Speedofsand;1292019 wrote:it does show how many games. week by week. are you that fucking stupid?
Dear lord ... and my jimmies are rustled? LOL!
It shows how many players on a team are injured in a given week. Not how many games a particular player is injured. Theoretically, you start with four injured players in Week 1 and end up with 8 players injured in Week 16. That's a steady slope of 4/15ths. Using that, there are a total of 104 games missed by one of all the players on the team. Figure that out on a per-week basis, and you have approximately 6.5 players out of 53 injured in a given game. 6.5 out of 53 is about 12.26%, leaving the average week with about 87.74% of the team is listed as active each week.
However, even if you want to just go with Week 16 against the 53-man roster, you're looking at 8 of the 53 ... 15.1% of the players, which is the worst ratio your graph shows. Assume that we apply that evenly to all players (which is obviously not accurate) across the entire year. That still means they only miss just under 2 games a year. Compare that to our 26.45% from Taylor.
How are you not getting this? And I'm stupid? No matter what stats you try to manipulate, they don't support your claim that an average player spends 20% of his career on the DL.
Speedofsand;1292019 wrote:so now I can't include guys who got injured because you say they are 'scrubs'?
WTH difference does that make?
If a player is injured and not needed in the game, they are more likely to be left on the injured list. That's how it skews the percentage of the season they spend injured.
If a player is injured and not deemed valuable enough, they'll be released and not picked up, even if they might be healthy to play the very next year. That's how it skews average career length. Use your head, here. This isn't biochemical engineering.
Speedofsand;1292019 wrote:It does not matter when he got drafted.

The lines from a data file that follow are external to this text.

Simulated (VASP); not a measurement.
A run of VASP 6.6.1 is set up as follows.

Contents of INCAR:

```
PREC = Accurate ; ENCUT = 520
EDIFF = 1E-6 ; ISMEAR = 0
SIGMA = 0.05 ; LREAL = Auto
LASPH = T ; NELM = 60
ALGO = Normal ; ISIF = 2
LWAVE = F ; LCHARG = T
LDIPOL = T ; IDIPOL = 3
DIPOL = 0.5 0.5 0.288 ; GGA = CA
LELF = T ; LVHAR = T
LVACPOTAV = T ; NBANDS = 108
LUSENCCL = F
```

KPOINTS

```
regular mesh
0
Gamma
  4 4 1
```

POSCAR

The statistics would indicate otherwise. If the average career in the NFL is 3.4 years, and the average career of a first round draft pick in the NFL is 9.3 years, I'd say the numbers suggest it matters very much when he got drafted. Given that draft order is typically a gauge of perceived talent and value as a player, it would indicate that talent plays a larger role in the shortening of a career than injury propensity.
Speedofsand;1292019 wrote:If a player on the field gets injured, it counts as an injury.
Hell, if a player gets injured OFF the field, it counts as an injury. The length of the injury, in games, can largely be influenced by a player's perceived value to the team, though. It's not whether they get injured. It's how long they stay injured but employed as a RB.
Speedofsand;1292019 wrote: I never said Taylor never ever got hurt, you said he was another Beanie Wells.
I disagree.
Technically, prior to this year (which, admittedly, doesn't leave much data), Beanie had only missed five games in three years (3 in 2010, 2 in 2011). That puts him closer to those other backs I mentioned, but it does seem like he's always banged up.
Speedofsand;1292019 wrote:Some would say it takes toughness to return from multiple injuries, instead of just retiring in 3 years.
To some degree, it does. It also take a team willing to pay you to be on their roster. THAT is the distinction. Doesn't matter how tough you are if nobody is willing to pay you to be in their team anymore.
Look, I'm not even saying he's not a "hang tough" guy in light of his injuries. On the contrary, I think he most likely was. I'm just saying he got injured more than most, which is why he acquired the nickname.
Speedofsand;1292019 wrote:Oh I see now. Couldn't tell you meant only 1st round draft picks who made a pro bowl & retired as a top 25 all-time RB.
Not all of those retired as a top-25 all-time running back. Hell, only three of them finished ahead of Taylor in career yardage (a testament to his value when healthy). Exaggeration isn't going to help.
I was just pulling players that came to mind in recent memory. I can pull crappier starters, too, if you'd like:
Edge James (played in 84.1% of the games during his 11 seasons)
Cedric Benson (played in 81.3% of the games during his 7 seasons prior to this year)
Brandon Jacobs (played in 89.3% of the games during his 7 seasons prior to this year)
Ricky Williams (played in 83.5% of the games during his 11)
Ronnie Brown (played in 82.1% of the games during his 7 seasons prior to this year)
As for those other metrics, I used those to point out that he wasn't your average scrub that was going to get dropped at the first high ankle sprain. He was too good a player for that. Other players of a similar pedigree are guaranteed to be able to play as long as they are physically capable. It removes talent from being a factor in the length of one's career. That, plus the fact that the article I cited stated it as well, is the only reason I used those metrics specifically. Either way, you're dealing with more than one variable when you compare Taylor to some undrafted free agent 4th string RB.
If the former gets a high ankle sprain, the team will wait it out until he is healthy again. If the latter gets the exact same injury with the exact same recuperation time frame, he gets dropped. Same injury ends one person's career while just putting the other's on hold, and it has everything to do with the value of the player ... not his propensity to injury.
I can tell you like the guy, and I don't blame you. He was a good running back ... a very good running back. You don't finish in the top 25 all-time in yards without being a good running back.
But the dude was fragile. There's no way around it.